Who stole the magic of Christmas?

In association with OSHA Boutique

I am a self-confessed Christmas lover. I love the lights, the decorations, the atmosphere and dare I say it, the Christmas tunes. I have always loved Christmas, from when I was a small child with visions of Santa etched into my imagination nibbling my way through a selection box, to an adult who every year looks forward to catching up with old friends and family and indulging in too many glasses of mulled wine and that guilt-free calorific Christmas dinner.

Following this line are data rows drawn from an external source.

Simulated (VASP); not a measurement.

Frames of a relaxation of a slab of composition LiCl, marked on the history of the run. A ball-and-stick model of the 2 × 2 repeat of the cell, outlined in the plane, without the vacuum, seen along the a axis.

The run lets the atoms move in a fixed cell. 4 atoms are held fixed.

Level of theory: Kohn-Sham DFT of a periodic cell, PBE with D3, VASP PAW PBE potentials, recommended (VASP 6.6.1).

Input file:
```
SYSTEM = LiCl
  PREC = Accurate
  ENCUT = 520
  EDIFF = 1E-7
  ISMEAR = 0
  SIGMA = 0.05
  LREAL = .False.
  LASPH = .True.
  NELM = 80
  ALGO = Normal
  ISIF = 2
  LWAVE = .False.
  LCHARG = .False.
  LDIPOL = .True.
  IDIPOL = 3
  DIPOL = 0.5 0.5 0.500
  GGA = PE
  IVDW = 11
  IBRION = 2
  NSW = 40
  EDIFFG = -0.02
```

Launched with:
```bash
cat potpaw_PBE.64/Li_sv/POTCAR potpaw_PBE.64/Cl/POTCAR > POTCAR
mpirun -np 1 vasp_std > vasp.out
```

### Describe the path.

As a Christmas enthusiast, I should probably relish in the fact that the festive season seems to be starting earlier every single year. But I don’t. The Christmas “creep” doesn’t even wait until Halloween is over any more. It’s more like a Christmas sprint. Beside monkey nuts and pumpkins you’ll find mince pies and tinsel. Skeletons leer and bearded Santas beam within metres of one another. And that’s only the tip of the Yuletide iceberg, this year some Department Stores started selling Christmas decorations in August. Most years that’s only the start of the Irish summer!

Traditionally, Christmas begins on the 8th of December, but, I think many will concede that the 1st of December is not an unreasonable date to start pulling out the fairy lights and baubles from the attic. The 12th of November, however, is a little too early by any account to have an entire city lit up and bells-a-jingling. It also makes it exceedingly difficult for small retailers to compete with big department stores and high street shops, who are festooning their windows with pine cones and holly the moment the kids have the Halloween haul eaten.

Since the economic downturn, many people have started their Christmas shopping far earlier, to alleviate financial pressure coming up to the main event, so this has contributed to the elementary mistletoe-hanging . This is certainly understandable. But has the downturn taught us anything? Instead of trying to maintain the extravagant standards pre-recession, should we not learn from it and try to change our habits? Shouldn’t true Christmas spirit be prevailing now more than ever? Regardless of race, religion or culture, Christmas is about community, selflessness and giving. Be that giving your time to an old friend over the festive period, giving a hand at a local charity fundraiser, or giving a few bob to the young fella who helped you carry the messages to your car on a miserable winters’ night.

I am a Christmas fanatic. By the 29th of December I start feeling nostalgic and wishing it was Christmas Eve all over again. But even I feel that the special Christmas feeling is lost when we try to begin the festive period in October. I also think of the people who for loss or loneliness do not love Christmas, and are subjected to an almost 12 week onslaught of Mariah Carey and the Jingle Bell Rock. Remember this Christmas the things in your life that bring you happiness, that money simply cannot buy.